(Picture from here.)
I’m a big fan of technology. There are technological solutions to many of the world’s issues from hunger to clean water. The problems we face are usually how to get people out of the way of solving the problem rather than the problem itself.
That said, I’m definitely not a fan of humanizing technology.
Let me be very clear. I am all in favor of making technology easy. I want getting food and clean water to be so cheap and comfortable that you’d have to spend money and effort not to get it. I want to be able to ask my computational partner, think I’d like that? And have it come back to me with a cogent answer.
But I don’t want it to try to act like a human being. I’m not interested in the illusion of an experiential entity.
There’s a strong pursuit of this illusion going on now. The most recent one to come across my desk is Jibo, a robotic device that is intended to integrate into a family. To act in the role of a person. (See here.)
Jibo was developed by MIT’s Cynthia Breazeal with the expressed intent of becoming “part of the family.” (See here.) She feels emotion is the “next wave of this humanized high-touch engagement with technology.”
I’m not a fan.
I like a humanized robot voice better than a voice that sounds artificial mainly because it’s more intelligible. And I really like some of the capabilities advertised for Jibo. It has strong facial recognition coupled with a good camera. So it can take pictures like nobody’s business. Since it can identify users, it’s a no-hands portal to the net and can be a real internet helper with reminders and such. My objection isn’t what it can do but how it presents itself.
For example, in the Jibo advertisement the robot does things like read a story to a child. According to the article Jibo will “put a smile on your face and make you feel better.”
It worries me that someone thinks consumer machine is necessary for that.

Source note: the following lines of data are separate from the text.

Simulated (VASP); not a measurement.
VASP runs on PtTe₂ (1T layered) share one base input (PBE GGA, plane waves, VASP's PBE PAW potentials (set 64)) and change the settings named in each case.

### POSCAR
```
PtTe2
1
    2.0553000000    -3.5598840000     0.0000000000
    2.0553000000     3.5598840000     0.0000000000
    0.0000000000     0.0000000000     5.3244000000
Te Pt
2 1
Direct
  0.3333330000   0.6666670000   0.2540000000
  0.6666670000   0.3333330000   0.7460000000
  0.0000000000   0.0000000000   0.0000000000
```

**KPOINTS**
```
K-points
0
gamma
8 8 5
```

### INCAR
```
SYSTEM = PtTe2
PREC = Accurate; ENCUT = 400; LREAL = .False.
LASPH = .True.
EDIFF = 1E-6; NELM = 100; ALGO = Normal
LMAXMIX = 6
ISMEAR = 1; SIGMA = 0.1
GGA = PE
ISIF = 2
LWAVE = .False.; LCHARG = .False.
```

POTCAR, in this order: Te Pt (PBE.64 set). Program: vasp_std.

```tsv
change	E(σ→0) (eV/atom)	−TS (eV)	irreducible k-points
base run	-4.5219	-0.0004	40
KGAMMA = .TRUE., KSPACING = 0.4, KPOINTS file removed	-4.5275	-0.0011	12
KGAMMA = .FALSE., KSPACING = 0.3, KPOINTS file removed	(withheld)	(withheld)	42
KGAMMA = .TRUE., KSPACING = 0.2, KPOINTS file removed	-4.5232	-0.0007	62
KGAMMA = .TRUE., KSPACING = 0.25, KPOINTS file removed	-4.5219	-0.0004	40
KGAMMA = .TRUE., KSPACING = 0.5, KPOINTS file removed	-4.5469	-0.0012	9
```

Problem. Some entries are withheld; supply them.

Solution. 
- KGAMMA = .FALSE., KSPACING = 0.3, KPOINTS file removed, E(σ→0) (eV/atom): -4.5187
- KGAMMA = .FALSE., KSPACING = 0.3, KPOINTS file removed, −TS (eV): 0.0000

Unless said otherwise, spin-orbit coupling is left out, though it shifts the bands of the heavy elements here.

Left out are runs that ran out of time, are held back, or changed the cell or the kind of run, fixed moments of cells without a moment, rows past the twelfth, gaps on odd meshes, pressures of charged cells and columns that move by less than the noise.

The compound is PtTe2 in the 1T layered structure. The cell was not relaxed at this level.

I have a dog. It greets me when I come home and puts a smile on my face and makes me feel better. Sometimes it makes a mess. It has to be taken out and walked. If I step on its tail by accident, it yelps in pain so I musn’t do that. The dog gives me a gift and requires an obligation. This is a transaction between us. This is a relationship between two experiential entities.
But Jibo is not an experiential entity. It is a machine that is intended to counterfeit the trappings of an experiential entity. It is designed to present the attributes of a relationship without the realization of a relationship.
This bothers me.
I think it’s important that we understand who we’re talking to. Who we’re in actual relationships with. I think, for example, we should be concerned about the welfare of our children, parents and friends. The welfare of celebrities doesn’t remotely interest me. I think we should concern ourselves with factual news rather then pleasant fiction. The relationships I have are with my wife, son and dog. Not my toaster. Not my microwave oven. Not my nice talking internet portal.
Fundamentally, it’s a distraction. I talked about the Turing Test a while back. Turing had the idea that a device that could imitate a human being could be as intelligent as a human being. Back then most of the literature conflated intelligence with the ability to experience things. After all, how could you be smart and not experience the world?
Now we know that it is quite possible. Intelligence and experience are very separable. We can have quite intelligent systems that have zero experiential nature and really dumb systems that fool people sufficiently to be thought intelligent. In fact, some of the truly creepy ideas in SF are systems that are very intelligent in their execution of tasks without such a nature. Think of Terminator.
Or, even better, remember the old Colossus or War Games movies. Now think of them again and realize there was nothing in those machines but elaborate rules engines. Nothing inside but LEDs and a hum.
Now, if there were a person (entity, experiential organism, alien) in Jibo, I’d be all over it.